THE GEOGRAPHY OF TRANSPORT SYSTEMS

Note: In 1990 Dollars, purchasing power parity.
Source: Data compiled by A. Maddison, University of Groningen.
Historically, the world's balance of wealth undertook two major shifts, one triggered by the industrial revolution (early 19th century) and the other, unfolding, triggered by globalization (late 20th century). Prior to the industrial revolution, the economic size of a nation was directly proportional to its population, which was dominantly rural. Agricultural surpluses permitted an initial division of labor and was used to support various crafts, administrative and service activities. The capacity to grow food was therefore the foundation of wealth of nations, since the greater the food surplus the larger the potential base for non-agricultural activities. Since China and India were mostly relying on rice cultivation (the most productive form of agriculture) supported by extensive irrigation systems, they achieved early in history the world's largest populations and correspondingly the largest GDP. They jointly accounted for 50% of the world's GDP up to the early 19th century. This situation would endure until the industrial revolution.
The mechanization of production brought by the industrial revolution broke the relationship between population and economic output. European countries and their offshoots (e.g. the United States), which historically had a modest share of the global GPD, were able to become the world's dominant economies, some projecting this influence through colonial empires. By 1900 five nations accounted for about 45% of the world's GPD (United States, Great Britain, Germany, France, Italy and Japan), with the share of China and India collapsing to less than 20%. By the 1970s, China and India jointly accounted for less than 9% of the world's GDP in spite of their surging populations and the United States peaked at 22% of the world's GDP.
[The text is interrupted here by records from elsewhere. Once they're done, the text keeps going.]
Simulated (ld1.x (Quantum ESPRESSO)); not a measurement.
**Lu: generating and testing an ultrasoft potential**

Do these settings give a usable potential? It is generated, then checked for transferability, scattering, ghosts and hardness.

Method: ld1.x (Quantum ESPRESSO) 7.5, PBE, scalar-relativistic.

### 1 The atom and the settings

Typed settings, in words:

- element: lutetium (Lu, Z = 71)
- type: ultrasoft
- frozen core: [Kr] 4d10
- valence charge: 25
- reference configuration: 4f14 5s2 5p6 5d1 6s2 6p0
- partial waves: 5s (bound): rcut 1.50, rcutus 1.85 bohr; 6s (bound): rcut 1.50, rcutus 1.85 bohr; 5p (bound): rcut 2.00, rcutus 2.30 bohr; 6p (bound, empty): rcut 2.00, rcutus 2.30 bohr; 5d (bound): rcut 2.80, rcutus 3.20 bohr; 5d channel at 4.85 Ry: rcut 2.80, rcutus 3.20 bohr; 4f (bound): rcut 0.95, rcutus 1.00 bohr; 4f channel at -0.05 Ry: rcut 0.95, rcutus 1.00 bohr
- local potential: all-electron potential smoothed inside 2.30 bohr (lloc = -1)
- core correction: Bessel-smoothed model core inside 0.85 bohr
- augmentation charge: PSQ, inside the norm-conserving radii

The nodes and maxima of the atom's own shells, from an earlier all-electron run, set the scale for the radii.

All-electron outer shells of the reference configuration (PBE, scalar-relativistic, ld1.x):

In the late 1980s and early 1990s a rebalancing of the world's GDP began. By undertaking their own industrial revolution within an integrated global economy China and later India were able to gradually reclaim a share of the GDP more in line with their populations. It could be postulated that once this rebalancing is completed and that the global economy will reach a new equilibrium where economic output will be correlated with population, as it is was before the industrial revolution.